’Tis the season for genre film-makers and distributors to cash in with horror-themed Christmas movies. So if current hit Violent Night sounds a little too classy and mainstream, then here is this shoddily made but tinsel-bright gift for you, the cinematic equivalent of a cheap soap and body lotion set bought at the last minute. It’s serviceable, but not a lot of thought went into it.
Adding to the corpus of films about Santas who are not just bad but positively evil (see also Krampus, Rare Exports et al), Christmas Bloody Christmas builds its plot around an animatronic toy-shop Santa Claus robot that suddenly develops a murderous instinct. Before the mayhem commences, however, the film spends time with record-store owner Tori (Riley Dandy) and her employee-friend Robbie (Sam Delich), two likable cool kids with opinions on all sorts of bands, movies and leisure activities that they ceaselessly bicker over. In fact, their fluent, lively dialogue and simmering flirtation feels surprisingly spontaneous and authentic, to the point where one rather dreads that the mayhem will soon start and all conversation will turn to various kinds of screaming. As Tori and Robbie visit some friends in a neighbouring shop and then make their way to a dive bar, the Robo-Claus comes to life and starts killing all and sundry.

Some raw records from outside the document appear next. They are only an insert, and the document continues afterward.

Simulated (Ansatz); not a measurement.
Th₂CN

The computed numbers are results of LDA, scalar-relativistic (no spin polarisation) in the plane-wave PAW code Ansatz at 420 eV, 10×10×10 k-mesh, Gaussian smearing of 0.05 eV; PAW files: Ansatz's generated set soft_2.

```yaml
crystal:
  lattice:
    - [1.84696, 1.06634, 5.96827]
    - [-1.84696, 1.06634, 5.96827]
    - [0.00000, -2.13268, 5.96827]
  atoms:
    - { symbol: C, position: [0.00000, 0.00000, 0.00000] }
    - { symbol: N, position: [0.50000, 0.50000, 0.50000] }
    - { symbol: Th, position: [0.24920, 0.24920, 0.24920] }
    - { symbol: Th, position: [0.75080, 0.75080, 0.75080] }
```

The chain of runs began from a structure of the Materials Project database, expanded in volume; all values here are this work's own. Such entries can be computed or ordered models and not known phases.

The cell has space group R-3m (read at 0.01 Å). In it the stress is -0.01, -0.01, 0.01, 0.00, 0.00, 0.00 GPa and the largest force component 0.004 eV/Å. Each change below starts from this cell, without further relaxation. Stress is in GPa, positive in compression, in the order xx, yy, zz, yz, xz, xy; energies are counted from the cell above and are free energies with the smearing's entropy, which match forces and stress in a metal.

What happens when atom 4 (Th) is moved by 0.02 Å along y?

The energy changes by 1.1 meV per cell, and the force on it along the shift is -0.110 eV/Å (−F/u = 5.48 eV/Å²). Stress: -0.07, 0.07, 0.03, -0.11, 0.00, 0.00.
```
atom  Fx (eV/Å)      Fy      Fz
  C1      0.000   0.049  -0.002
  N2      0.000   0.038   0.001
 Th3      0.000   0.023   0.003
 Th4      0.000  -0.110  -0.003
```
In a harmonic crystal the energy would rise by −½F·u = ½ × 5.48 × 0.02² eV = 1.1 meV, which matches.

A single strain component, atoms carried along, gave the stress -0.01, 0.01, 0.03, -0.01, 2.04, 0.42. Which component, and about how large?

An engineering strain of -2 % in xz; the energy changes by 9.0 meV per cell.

It’s never clearly explained why this electronic Father Christmas is so intent on killing Tori and Robbie when surely there are plenty of other people to attack, but you get the sense writer-director Joe Begos wasn’t so interested in motivation and logic. Sadly, that makes the film less engaging, but it must be acknowledged that Dandy is outstanding in the role of the lead/last girl, showing off real comic chops in the early running and then screaming with terror like a champ in the later stages. She might go far if she can break out of doing Christmas movies. Also fun is the lurid lighting design, which looks as if the whole set was illuminated only by various hues of fairy lights.
• Christmas Bloody Christmas is available on 9 December on Shudder.